The majestic Iron Condor, a Delta neutral strategy designed to take advantage of Vega and Theta. The sheer dynamics of this strategy will assuredly not all be placed in one blog, but I’ll give you some insight into the potential dynamics and how this strategy is incredibly malleable.
The Iron Condor in its most simple form is combining a Long Call Vertical and a Long Put Vertical, or a Short Call Vertical and a Short Put Vertical. By combining these 2 segments you can potentially do a highly specific trade based upon your vision and the various forecasts at your disposal.
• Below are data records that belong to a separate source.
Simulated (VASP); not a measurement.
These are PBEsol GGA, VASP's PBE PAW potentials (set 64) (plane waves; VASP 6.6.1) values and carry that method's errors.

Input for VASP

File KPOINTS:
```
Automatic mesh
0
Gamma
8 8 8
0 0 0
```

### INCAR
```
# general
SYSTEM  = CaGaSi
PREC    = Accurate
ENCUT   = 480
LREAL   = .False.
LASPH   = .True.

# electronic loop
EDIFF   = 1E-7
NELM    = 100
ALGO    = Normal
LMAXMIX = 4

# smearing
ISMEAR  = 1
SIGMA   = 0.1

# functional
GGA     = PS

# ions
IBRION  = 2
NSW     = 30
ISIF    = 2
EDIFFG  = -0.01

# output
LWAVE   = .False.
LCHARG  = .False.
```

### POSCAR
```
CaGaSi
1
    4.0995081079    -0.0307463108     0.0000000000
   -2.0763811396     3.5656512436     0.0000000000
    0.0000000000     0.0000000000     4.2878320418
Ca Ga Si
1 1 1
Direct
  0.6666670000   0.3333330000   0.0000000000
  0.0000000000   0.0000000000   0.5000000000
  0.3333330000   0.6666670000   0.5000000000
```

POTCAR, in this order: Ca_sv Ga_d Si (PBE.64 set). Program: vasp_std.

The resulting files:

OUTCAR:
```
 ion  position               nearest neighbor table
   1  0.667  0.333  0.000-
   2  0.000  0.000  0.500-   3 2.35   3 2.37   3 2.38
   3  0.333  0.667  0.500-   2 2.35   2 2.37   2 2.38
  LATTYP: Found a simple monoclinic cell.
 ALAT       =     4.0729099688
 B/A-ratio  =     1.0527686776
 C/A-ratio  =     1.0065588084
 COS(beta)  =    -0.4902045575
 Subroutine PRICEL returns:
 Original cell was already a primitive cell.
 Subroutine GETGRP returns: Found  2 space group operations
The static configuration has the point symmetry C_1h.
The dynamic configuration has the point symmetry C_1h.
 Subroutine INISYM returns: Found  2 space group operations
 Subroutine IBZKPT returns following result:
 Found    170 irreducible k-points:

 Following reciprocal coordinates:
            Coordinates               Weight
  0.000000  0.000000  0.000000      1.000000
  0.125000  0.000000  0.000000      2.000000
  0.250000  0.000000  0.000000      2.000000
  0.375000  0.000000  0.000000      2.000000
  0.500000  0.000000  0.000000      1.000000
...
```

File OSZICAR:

For example, lets say Implied Volatility is structurally low and you wish to be long and submit an Iron Condor. The Close Forecast states price, according to the model prediction, will be increasing over the specified duration to the expiration date you wish to trade. What you can do is provide a slightly Long Delta Iron Condor, by using the Long Put Vertical as more of a hedge on your Long Call Vertical than being a neutral hedging party.
By doing this you will create a finite risk, long delta iron condor, where your main risk is time.
For these types of trades contingent upon time you must be disciplined and exit according to both profit target, stop loss, and have a time function. For the more seasoned trader, you can convert the trade based upon updated Forecasts and roll contracts and verticals accordingly.
For beginners I would add that rolling is a beneficial strategy for taking profits off the table and specific moments; hedging with future verticals or naked contracts, but going off script should not be taken lightly for the novice trader. The best traders are trading a decision tree: If this happens, then that, and never going off script.
Preparation is the key to success, you must have a plan, and be prepared for the worst case scenario. Luckily with options, the majority of the time, the worst case scenario is defined.
Now to placement… Where do you place your strikes?
Well it depends, you can be Long the Iron Condor or Short, you can be Delta Long or Delta Short. Let’s go through the former.
You want to get the most bang for your buck on the combination, but it’s really up to the trader to determine where to place these specific strikes due to risk tolerances etc. but I will provide hopefully a helpful guide.
The more confident you are in the long delta position, the further ITM your Long Call is and the farther out your Short Call is, but too ITM poses a risk; and the further you push out the Short Call, the less it is a hedge.
You can use the High Forecast for the Short Call, and if the Close Forecast is above price, you use the ATM option, exiting when price breaches either the Close Forecast or the High Forecast, and then hedge for anomaly risk using the Low Forecast and a Long Put Vertical!